Mitt Romney called it “the most powerful and unaccountable bureaucracy in the history of our nation.” Senate Republican leader Mitch McConnell said more or less the same after President Obama, at the start of the year, appointed Richard Cordray as the head of the new Consumer Financial Protection Bureau. This new agency created by Dodd-Frank, McConnell offered, “is poised to be one of the least accountable and most powerful agencies in Washington.” Richard Shelby, the ranking Republican on the Senate Banking committee complained, “There’s no oversight, there’s no accountability.”
And yet for an agency that supposedly is answerable to no one, its people sure do testify a lot before Congress. The CFPB’s doors have been open for all of six months but already its people have been hauled before the House Oversight and Government Reform committee no less than three times. And when on Wednesday morning agency head Richard Cordray takes his seat before the House Committee on Financial Services, it will mark the 14th time an agency representative—Cordray, agency architect Elizabeth Warren (who recruited Cordray to the CFPB), or one of their minions –has appeared before Congress since March.

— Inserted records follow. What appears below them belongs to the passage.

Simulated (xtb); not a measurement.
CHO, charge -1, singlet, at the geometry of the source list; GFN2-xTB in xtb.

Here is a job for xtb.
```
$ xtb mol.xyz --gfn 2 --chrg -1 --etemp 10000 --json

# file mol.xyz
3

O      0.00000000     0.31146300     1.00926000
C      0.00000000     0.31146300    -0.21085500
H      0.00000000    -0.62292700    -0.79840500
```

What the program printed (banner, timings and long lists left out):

Cordray will have nothing fresh to say, of course. The agency is too new to have a track record of enforcement or rule-making so once again he’ll lay out its goals: transparency in all financial transactions, better financial education, a crackdown on “unfair, deceptive, or abusive” practices whether in the writing of a $400,000 mortgage or a $300 payday loan. He’ll reassure Congress that he welcomes their input and once again he’ll use a 1970 quote from Ronald Reagan to help sum up his philosophy.

He quoted Reagan when he appeared in January before a subcommittee of the House Oversight and Government Reform: “Free men engaged in free enterprise build better nations with more and better goods and services, higher wages and higher standards of living for more people. But free enterprise is not a hunting license.” He used that same “hunting license” quote when he appeared before the Senate Banking Committee later that month. And he’ll repeat that same Reagan quote once more on Wednesday according to the prepared testimony the CFPB press office sent out in advance of his appearance on Capitol Hill.
Cordray, the former Attorney General of Ohio, will again go to great lengths to show that he’s fair-minded and not someone convinced that all banks are evil. Sure, some people lost their homes due to “unscrupulous businesses” that “obscured loan terms or engaged in outright fraud.” But that’s only part of the story. “Sometimes people made bad decisions,” he’ll say in his opening statement. “Sometimes an unexpected event—like a loved one getting sick or a family member losing a job—overwhelmed even the most careful planning.”
Yet nothing Cordray says will make much difference. Polls show that Dodd-Frank is the president’s most popular legislative accomplishment. According to one poll, 74 percent of the electorate supports an agency that protects consumers against abuses by financial institutions. So Republicans part of the House Financial Services committee (just like their counterparts on both House Oversight and Senate Banking) will cast Cordray as an anti-business crusader trying to deny hard-working Americans access to credit—a “credit czar,” to quote Rep. Spencer Bachus, the Republican chairman of the Financial Services Committee, who said at the end of 2010 that Congress was “there to serve the banks.”
The CFPB is “a pretty scary thing,” Rick Santorum said recently on the campaign trail. It can determine “what loans you’re going to be able to qualify for, who you can do business with.” None of that’s true—the CFPB will have no say over who qualifies for what loan or who a consumer can do business with, unless that business is employing “unfair, deceptive, or abusive” practices—but that didn’t stop this presidential hopeful from concluding that the CFPB’s supposed policies prove that the Obama administration sees people in business as “nefarious” by nature.